Melting ice shifted the Earth's axis, scientists discover
Disappearing ice in polar regions, as well as pumping groundwater, were cited as the main contributors to the shifting axis.
The massive melting of the world’s glaciers due to global warming shifted the North and South poles in the mid-1990s and altered the Earth’s axis, scientists report in a new study published in Geophysical Research Letters.
“This is both remarkable and expected,” said scientist Peter Gleick, president-emeritus of the Pacific Institute and expert on hydrology and climate change. “We’re fundamentally changing the climate, now we’re having an impact on how the Earth spins,” said Gleick to The Weather Network, who was not involved in the study.
Similar to how the magnetic poles migrate, the locations of Earth's geographic poles are not static. For decades, the North pole had been slowly drifting southward when in 1995 the drift suddenly shifted eastward. The speed of this drift also accelerated between 1995 to 2020 by about 17 times from the previous average speed — from less than 1 cm to 10 cm per year.
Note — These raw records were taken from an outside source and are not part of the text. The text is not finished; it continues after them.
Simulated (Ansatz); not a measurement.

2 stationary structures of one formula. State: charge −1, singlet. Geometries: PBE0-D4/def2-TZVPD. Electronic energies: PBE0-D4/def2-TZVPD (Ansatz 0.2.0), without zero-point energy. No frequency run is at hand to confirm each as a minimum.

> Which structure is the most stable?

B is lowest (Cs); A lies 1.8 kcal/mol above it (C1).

Earth’s axis is tilted at an angle of 23.5 degrees. Earth has seasons because different parts of the planet are exposed directly to the Sun throughout the year. Credit: Przemyslaw "Blueshade" Idzkiewicz/ NASA
“The faster ice melting under global warming was the most likely cause of the directional change of the polar drift in the 1990s,” said study lead author Shanshan Deng, a doctoral student at the Institute of Geographic Sciences and Natural Resources Research at the Chinese Academy of Sciences.
The Earth’s axis is an invisible line around which it rotates or spins, turning once every 24 hours, like a perpetually spinning top. If the weight of a top is moved around, the spinning top would start to lean and wobble as its rotational axis changes, Vincent Humphrey, a climate scientist at the University of Zurich, explained to The Weather Network.
The same thing happens to the Earth when the massive weight of glacial ice in Greenland, Alaska, the Southern Andes, and elsewhere shift as their meltwater drains into the oceans. Winds, ocean currents, changes in the ocean floor, and fluctuations in atmospheric pressure are also factors that contribute to the motion of the Earth’s axis.
Melting glacial ice in Switzerland. Credit: Andrea Toffaletti. 500px. Getty Images
The change to the Earth’s axis isn’t large enough that it would affect daily life, notes Humphrey. It could change the length of day we experience, but only by milliseconds, he said.
This polar drift due to glacier ice melt was the subject of a 2013 study that examined satellite observations of the Earth’s gravity field, Humphrey noted. However, this new study reveals the poles had already begun to shift much earlier in the 1990s.
The melting of ice in the polar regions is the main driver of polar drift, with contributions from ice melting in nonpolar regions including the Caucasus and the Middle East.
In addition, the pumping of groundwater, and resulting large changes in water mass in areas like California, northern Texas, the region around Beijing and northern India, also played a role in this global water shift from land to the oceans, the study reported.
The study concludes that together, all this water movement explained the eastward change and acceleration in polar drift.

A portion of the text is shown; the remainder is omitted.